If You Go
What: The 14th Amendment: All a Cryin’
When: 6 p.m. Monday, Feb. 24
Where: Barking Legs Theatre, 1307 Dodds Ave.
Admission: Free
Information: https://barkinglegs.org/event/details/all-a-cryin-the-14th-amendment/
The people are smiling—including a young girl—obviously having a good time. An enormous crowd gathers on and around the Walnut Street Bridge in downtown Chattanooga.
The objects of their happiness? Dead black men and women hanging from trees, telephone poles and bridges, the victims of lynchings.
Such harrowing images are part of the short film, The 14th Amendment: All a Cryin’, which is part of an event set for Feb. 24 in Barking Legs Theatre.
The amendment says all U.S. citizens, regardless of race, religion, gender or sexual orientation, are entitled to equal protection under the law. The 18-minute film contends that, despite the amendment’s promise, those protections are not always honored when it comes to African Americans. To make its point, along with the lynching photos in the film it includes video snippets showing violent takedowns and shootings of blacks during arrests in recent years.
“I spent pretty much two whole days finding the material and having this growing feeling of dread in my stomach as I watched all of it,” said UTC videographer Jacob Cagle, who put the film together. “It was so profoundly horrific. You feel absolutely lost and helpless after spending hours watching and rewatching the footage, just trying to find some reason in all the chaos.”

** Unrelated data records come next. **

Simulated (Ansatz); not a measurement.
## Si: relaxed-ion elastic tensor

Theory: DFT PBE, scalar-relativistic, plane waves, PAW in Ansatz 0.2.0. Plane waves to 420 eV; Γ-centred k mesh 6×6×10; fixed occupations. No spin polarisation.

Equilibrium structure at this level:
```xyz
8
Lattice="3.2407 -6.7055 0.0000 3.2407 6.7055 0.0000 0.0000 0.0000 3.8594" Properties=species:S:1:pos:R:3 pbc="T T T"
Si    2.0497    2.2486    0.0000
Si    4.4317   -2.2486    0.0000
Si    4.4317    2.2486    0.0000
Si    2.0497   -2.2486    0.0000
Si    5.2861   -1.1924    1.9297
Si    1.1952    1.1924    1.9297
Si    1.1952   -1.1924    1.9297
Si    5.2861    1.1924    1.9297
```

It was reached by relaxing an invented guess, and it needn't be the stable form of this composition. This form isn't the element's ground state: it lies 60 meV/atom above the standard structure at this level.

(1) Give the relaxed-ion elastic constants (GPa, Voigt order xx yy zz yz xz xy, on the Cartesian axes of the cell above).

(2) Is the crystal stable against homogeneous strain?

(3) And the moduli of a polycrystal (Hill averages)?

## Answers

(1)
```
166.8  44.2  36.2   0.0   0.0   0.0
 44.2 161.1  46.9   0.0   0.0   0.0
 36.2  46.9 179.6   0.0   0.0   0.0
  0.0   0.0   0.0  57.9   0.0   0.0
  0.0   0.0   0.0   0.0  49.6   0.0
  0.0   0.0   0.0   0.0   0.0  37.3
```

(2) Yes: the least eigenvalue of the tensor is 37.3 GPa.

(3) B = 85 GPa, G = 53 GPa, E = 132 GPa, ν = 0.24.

Executive Producer Nicole Brown, academic advisor and adjunct faculty member in the Department of Communication, says the film isn’t pointing fingers.
“We’re not bashing anyone. We’re just telling the truth of the history,” she says.
The upcoming presentation of the film at Barking Legs is not just a journey of visual horror. Opening the program are the Singing Mocs, a new a cappella group at UTC who will add its voices to a recitation of the Langston Hughes poem, “Let America be America Again.”
The film also features a spoken-word performance by Barking Legs’ Marcus Ellsworth as well a string quartet performing a musical piece written by Jonathan McNair, UC Foundation professor in the UTC Department of Music. The piece also is titled The 14th Amendment: All a Cryin’ and is based on an old spiritual, “Listen to the Lambs All a-Cryin’.”
“Around 2015, I started following a newsfeed that was posting videos of African Americans being brutalized by police at routine traffic stops. And that was really painful, and made me really troubled and angry. And I decided that I had to do something,” McNair says.
“As I thought about the subject matter, the refrain of the spiritual called ‘Listen to the Lambs All a-Crying,’ it began to occur to me. Who are the lambs all a-crying? The people who are being brutalized and killed. Their families who have lost their loved one. Maybe they had children, maybe they had siblings. They certainly had parents. They had friends in the community.”
In the musical piece, each instrument and the music it plays corresponds to one of those affected people:
- Viola: Friend Who Lost Someone
- Cello: Preacher/Father Who Lost a Child
- Violin: Grieving Family Member
- First Violin: Mother Who Lost a Child
- All Together: Community Conversations/Reactions Speaking in One Voice
The 14th Amendment: All a Cryin’ has been performed twice before, once in February 2019 at the UTC Multicultural Center and again in August 2019 at the Bessie Smith Cultural Center. In its debut, McNair’s music was performed by the Marian Anderson String Quartet, an ensemble of four African-American musicians who have performed at presidential inaugural ceremonies and in concert and music festivals across the country. The ensemble conducted a residency at UTC in 2014.
At the end of the film’s debut, the audience was stunned, Brown says, “People could not say anything, not a word. There was silence for 15 minutes.”
Some also have seen the film twice and Brown says their comments echo a central emotion.
“It hits you in the jugular every time.”